Some time last week, while I was at Eagle Engraving, Laurie handed me a single letter-sized sheet of thick paper. I thought it was paper, anyway. It turned out to be a sheet of inkjet-printable flexible magnet that could be laser cut cleanly. It was a sample given to her by a supplier on his recent visit to the shop, but she thought I’d get more use out of it than they would so I inherited this new material. I was genuinely curious about how it would process, so I knew it’d be this week’s project here!
Later on, Will helped me focus the project. He’s “that guy that does stuff” at Eagle, and he’s every bit as much a prisoner to video game nostalgia as I am.
“What should I cut out of this stuff?” I asked.
“You really can’t guess what my answer to that is?” he replied. I glanced at his monitor, absolutely riddled with little blue pixel robots.

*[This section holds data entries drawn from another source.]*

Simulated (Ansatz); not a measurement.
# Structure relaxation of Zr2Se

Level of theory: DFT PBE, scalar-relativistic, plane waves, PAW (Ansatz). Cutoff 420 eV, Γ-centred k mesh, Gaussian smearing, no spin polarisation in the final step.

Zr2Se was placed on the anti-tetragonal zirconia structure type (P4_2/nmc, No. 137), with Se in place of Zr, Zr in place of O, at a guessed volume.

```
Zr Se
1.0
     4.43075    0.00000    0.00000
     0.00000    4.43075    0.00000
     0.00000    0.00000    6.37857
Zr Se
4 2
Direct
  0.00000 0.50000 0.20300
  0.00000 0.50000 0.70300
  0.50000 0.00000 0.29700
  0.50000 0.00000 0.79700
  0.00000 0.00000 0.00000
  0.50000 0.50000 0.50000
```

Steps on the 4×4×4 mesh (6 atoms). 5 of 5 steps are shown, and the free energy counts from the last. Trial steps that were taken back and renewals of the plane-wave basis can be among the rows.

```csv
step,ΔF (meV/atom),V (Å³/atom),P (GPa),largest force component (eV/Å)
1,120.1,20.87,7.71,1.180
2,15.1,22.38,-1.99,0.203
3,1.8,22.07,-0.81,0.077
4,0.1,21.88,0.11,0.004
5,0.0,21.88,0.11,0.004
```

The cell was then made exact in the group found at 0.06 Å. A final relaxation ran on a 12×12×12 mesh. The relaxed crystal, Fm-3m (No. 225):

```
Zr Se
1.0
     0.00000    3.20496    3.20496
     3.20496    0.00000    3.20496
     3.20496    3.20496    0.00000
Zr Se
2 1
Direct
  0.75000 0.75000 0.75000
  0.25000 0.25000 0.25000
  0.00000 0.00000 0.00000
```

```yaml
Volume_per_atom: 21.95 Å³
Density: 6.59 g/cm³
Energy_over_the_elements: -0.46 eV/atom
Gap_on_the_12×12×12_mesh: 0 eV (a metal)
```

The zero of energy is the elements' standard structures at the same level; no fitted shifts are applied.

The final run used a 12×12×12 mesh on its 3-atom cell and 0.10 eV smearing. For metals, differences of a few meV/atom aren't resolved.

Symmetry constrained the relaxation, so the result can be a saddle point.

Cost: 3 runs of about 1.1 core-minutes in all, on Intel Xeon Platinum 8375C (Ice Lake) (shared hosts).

“I don’t know!” came out instinctively, but my brain caught up to what I was looking at and I added, “Mega Man?”
“There you go.”
It didn’t take me long to settle on Robot Master faces, as seen on the stage select screens of, in particular, Mega Man 1–6. I ran an initial test on just the first game, but it was successful enough that I filled the rest of the sheet with all 46 classic NES robot masters. For a short while I thought about adding Mega Man 9 and 10, retro-style sequels that came out only a few years ago, and I briefly flirted with using fan-made 8-bit recreations of the portraits from Mega Man 7 and 8. Unfortunately, I only had one sheet!
Design was mostly simple, isolating the individual portrait frames from their respective games’ stage selection screens and then tracing them with a cut line. Each game has a different look to the frames, and I wanted to make sure that the laser cut matched the style of the frame. I even made sure to account for the one single robot whose head sticks outside of his frame: Quick Man’s boomerang head piece. It added four pixels that I’ve cut faithfully!
Laser cutting the printed page was relatively pain free for two reasons: the minimal thickness of the material meant I didn’t have to spend too much time dialing in power and speed settings, and I employed a registration mark system to help align the printed graphics to the laser cut lines. Black outline targets are printed on the four corners of the sheet, and I enable a red dot pointer that matches where the (otherwise invisible) laser would cut so that I could watch it trace a vector engraving path on those targets. If you look closely, you can see that the registration wasn’t perfect, but it was far better than I could have achieved without using those marks.
The final result sure looks good! Unfortunately, the material is so incredibly thin that the magnets won’t hold anything up except themselves; don’t expect to leave a grocery list on your fridge with one of these. They also suffer from an issue any inkjet print will: they’re not waterproof. The print didn’t run at all, which was a shock to me, but when Fire Man was doused with a few drops of water, his papery surface blistered up a bit and discolored. He’s never been a fan of cold stuff.
By the way, if you ever want to know which Robot Master to take out first in your game, I highlighted each one with the selection graphics from their respective games. Thanks to Miranda Paugh and her site, The Mega Man Home Page, for boss order tips!